Question 2: Make a histogram of loan_purpose with x-axis being the counts and y-axis being the purposes. You can use +cord_flip() to flip the x- and y- axis. What are the three most common reasons for making the loan in the data set?

ggplot(loans_full_schema) + geom_bar(aes(loan_purpose),fill="orange")+coord_flip()+
  labs(title = "The distribution of Loan purpose", y = "Loan Purpose", x="Count") + 
  theme(plot.title = element_text(hjust = 0.5, size = 18), axis.title = element_text(size = 13), 
  axis.text=element_text(size=10), plot.margin = margin(15,24,20,14)) 

Answer: Debt_consolidation, credit card and other are the thre most common reasons for making the loan in the data set.


Question 3: In terms of loan amount, which loan purpose results in the highest loan amount? which results in the lowest? Make sense of your answer.

ggplot(loans_full_schema) + geom_boxplot(aes(loan_amount,loan_purpose),fill="lightyellow")+
  labs(title = "Loan amount vs Loan purpose", y = "Loan Purpose", x="Loan amount ($)") + 
  theme(plot.title = element_text(hjust = 0.5, size = 18), axis.title = element_text(size = 13), 
        axis.text=element_text(size=10), plot.margin = margin(15,24,20,14)) 

Answer: Small business has the highest loan amount, vacation has the lowest loan amount(in terms of median value).

Reasoning: According to the graph, small business has about $18k of loan amount, while vacation has about $5k loan amount in terms of median value. This makes sense to me because it does cost certain amount of money to start a business no matter what it is, from the graph of “The distribution of loan purpose”, we know that the total count of small business loan is pretty low, but still get the highest median loan amount, this also support the conclusion; but normally, people won’t get a loan to take a vacation.


Question 4: Borrowers with which loan purpose have the highest median annual income? Does this make sense to you?

ggplot(loans_full_schema) + geom_boxplot(aes(annual_income,loan_purpose),fill="lightyellow")+
  labs(title = "Annual income vs Loan purpose", y = "Loan Purpose", x="Annual income ($)") + 
  theme(plot.title = element_text(hjust = 0.5, size = 18), axis.title = element_text(size = 13), 
        axis.text=element_text(size=10), plot.margin = margin(15,24,20,14)) 

ggplot(loans_full_schema) + geom_boxplot(aes(annual_income,loan_purpose),fill="lightyellow")+
  labs(title = "Annual income vs Loan purpose", y = "Loan Purpose", x="annual_income ($)") + 
  theme(plot.title = element_text(hjust = 0.5, size = 18), axis.title = element_text(size = 13), 
        axis.text=element_text(size=10), plot.margin = margin(15,24,20,14)) +
  xlim(0,150000)
## Warning: Removed 706 rows containing non-finite values (`stat_boxplot()`).

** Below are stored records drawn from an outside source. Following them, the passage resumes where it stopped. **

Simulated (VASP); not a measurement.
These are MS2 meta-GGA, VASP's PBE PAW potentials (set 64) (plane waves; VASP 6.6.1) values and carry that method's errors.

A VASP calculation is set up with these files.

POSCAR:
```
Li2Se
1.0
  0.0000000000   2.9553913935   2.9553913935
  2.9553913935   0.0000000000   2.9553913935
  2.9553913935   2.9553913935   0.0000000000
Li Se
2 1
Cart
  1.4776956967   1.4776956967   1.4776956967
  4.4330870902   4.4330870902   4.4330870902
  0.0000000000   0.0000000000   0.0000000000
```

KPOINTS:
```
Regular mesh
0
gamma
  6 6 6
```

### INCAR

Answer: Small business owner has the highest median annual income from the plot.

Reasoning: Small business owner has about $75k annual income from the graph.It does make sense to me because business owners make more money than average in general.


Question 5: Is there a relationship between annual income and loan amount? Why?

ggplot(loans_full_schema) + geom_point(aes(annual_income,loan_amount ), color = "blue") +
  labs(title = "Loan amount vs Annual income", x = "Annual income ($)", y="Loan amount ($)") + 
  theme(plot.title = element_text(hjust = 0.5, size = 16), axis.title = element_text(size = 13), 
        axis.text=element_text(size=10), plot.margin = margin(15,24,20,14))

Answer: There is no direct relationship between the two variables from the first graph.

Reasoning: Most loan amount are concentrated between 0~250k no matter what annual income is according to the graph, even there are few outliers, but do not affect the situation in general. But this doesn’t make sense to me, then I found out from the graph of “The distribution of loan purpose”, most borrowers from this data set get loans for debt consolidation and credit card, this explains why the loan amount has no relationship with annual income.